I am trying to optimize the sql query on a large event table (10 million+ rows) for date range search. I already have unique index on this table which (lid, did, measurement, date).The query below is trying to get the event of three type of measurement (Kilowatts, Current and voltage) for every 2 second interval in date column :
SELECT *, FLOOR(UNIX_TIMESTAMP(date)/2) AS timekey
from events
WHERE lid = 1
and did = 1
and measurement IN ("Voltage")
group by timekey
UNION
SELECT *, FLOOR(UNIX_TIMESTAMP(date)/2) AS timekey
from events
WHERE lid = 1
and did = 1
and measurement IN ("Current")
group by timekey
UNION
SELECT *, FLOOR(UNIX_TIMESTAMP(date)/2) AS timekey
from events
WHERE lid = 1
and did = 1
and measurement IN ("Kilowatts")
group by timekey
This is the table that I am trying to look up to.
=============================================================
id | lid | did | measurement | date
=============================================================
1 | 1 | 1 | Kilowatts | 2020-04-27 00:00:00
=============================================================
2 | 1 | 1 | Current | 2020-04-27 00:00:00
=============================================================
3 | 1 | 1 | Voltage | 2020-04-27 00:00:00
=============================================================
4 | 1 | 1 | Kilowatts | 2020-04-27 00:00:01
=============================================================
5 | 1 | 1 | Current | 2020-04-27 00:00:01
=============================================================
6 | 1 | 1 | Voltage | 2020-04-27 00:00:01
=============================================================
7 | 1 | 1 | Kilowatts | 2020-04-27 00:00:02
=============================================================
8 | 1 | 1 | Current | 2020-04-27 00:00:02
=============================================================
9 | 1 | 1 | Voltage | 2020-04-27 00:00:02
The expected result is retrieve all data that have the date equal to 2020-04-27 00:00:00 and 2020-04-27 00:00:02. The query provided above work as expected. But I am using UNION for look up different measurements on the table, I believe it might not be the optimal way to do it.

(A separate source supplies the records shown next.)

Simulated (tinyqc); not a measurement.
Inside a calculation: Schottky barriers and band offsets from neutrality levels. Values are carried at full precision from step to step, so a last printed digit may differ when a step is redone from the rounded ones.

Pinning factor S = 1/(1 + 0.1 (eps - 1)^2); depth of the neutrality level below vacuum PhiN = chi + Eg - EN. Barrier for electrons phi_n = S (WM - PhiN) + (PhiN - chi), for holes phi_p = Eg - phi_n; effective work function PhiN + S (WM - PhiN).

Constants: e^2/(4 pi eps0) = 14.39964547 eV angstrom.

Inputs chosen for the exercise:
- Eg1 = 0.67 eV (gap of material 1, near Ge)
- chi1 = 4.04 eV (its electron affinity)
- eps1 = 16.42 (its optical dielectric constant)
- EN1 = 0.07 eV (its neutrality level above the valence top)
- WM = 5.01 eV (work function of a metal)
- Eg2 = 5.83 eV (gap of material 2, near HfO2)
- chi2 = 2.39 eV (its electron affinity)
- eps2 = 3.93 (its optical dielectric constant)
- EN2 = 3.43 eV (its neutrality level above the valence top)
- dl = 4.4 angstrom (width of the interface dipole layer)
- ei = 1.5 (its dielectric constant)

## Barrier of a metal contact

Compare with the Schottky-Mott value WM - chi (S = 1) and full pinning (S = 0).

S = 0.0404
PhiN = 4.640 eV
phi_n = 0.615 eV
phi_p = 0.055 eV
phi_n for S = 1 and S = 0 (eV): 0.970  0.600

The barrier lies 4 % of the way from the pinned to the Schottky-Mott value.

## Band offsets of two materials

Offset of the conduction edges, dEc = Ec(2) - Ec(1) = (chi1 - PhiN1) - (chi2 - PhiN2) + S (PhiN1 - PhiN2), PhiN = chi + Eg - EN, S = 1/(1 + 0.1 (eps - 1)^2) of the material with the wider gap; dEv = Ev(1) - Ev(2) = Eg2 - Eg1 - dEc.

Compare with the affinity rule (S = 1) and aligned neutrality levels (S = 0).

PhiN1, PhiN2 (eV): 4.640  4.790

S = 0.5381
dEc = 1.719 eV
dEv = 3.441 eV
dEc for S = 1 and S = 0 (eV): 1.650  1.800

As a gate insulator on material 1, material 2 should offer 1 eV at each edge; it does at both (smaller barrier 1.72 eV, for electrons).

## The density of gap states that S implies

Can any SQL expert help me to tone the query that I have to increase the performance?
You have one record every second for each and every measurement, and you want to select one record every two seconds.
You could try:
select *
from events
where
lid = 1
and did = 1
and measurement IN ('Voltage', 'Current')
and extract(second from date) % 2 = 0
This would select records that have an even second part.
Alternatively, if you always have one record every second, another option is row_number()
(this requires MySQL 8.0):
select *
from (
select
e.*,
row_number() over(partition by measurement order by date) rn
from events
where
lid = 1
and did = 1
and measurement IN ('Voltage', 'Current')
) t
where rn % 2 = 1
This is a bit less accurate than the previous query though.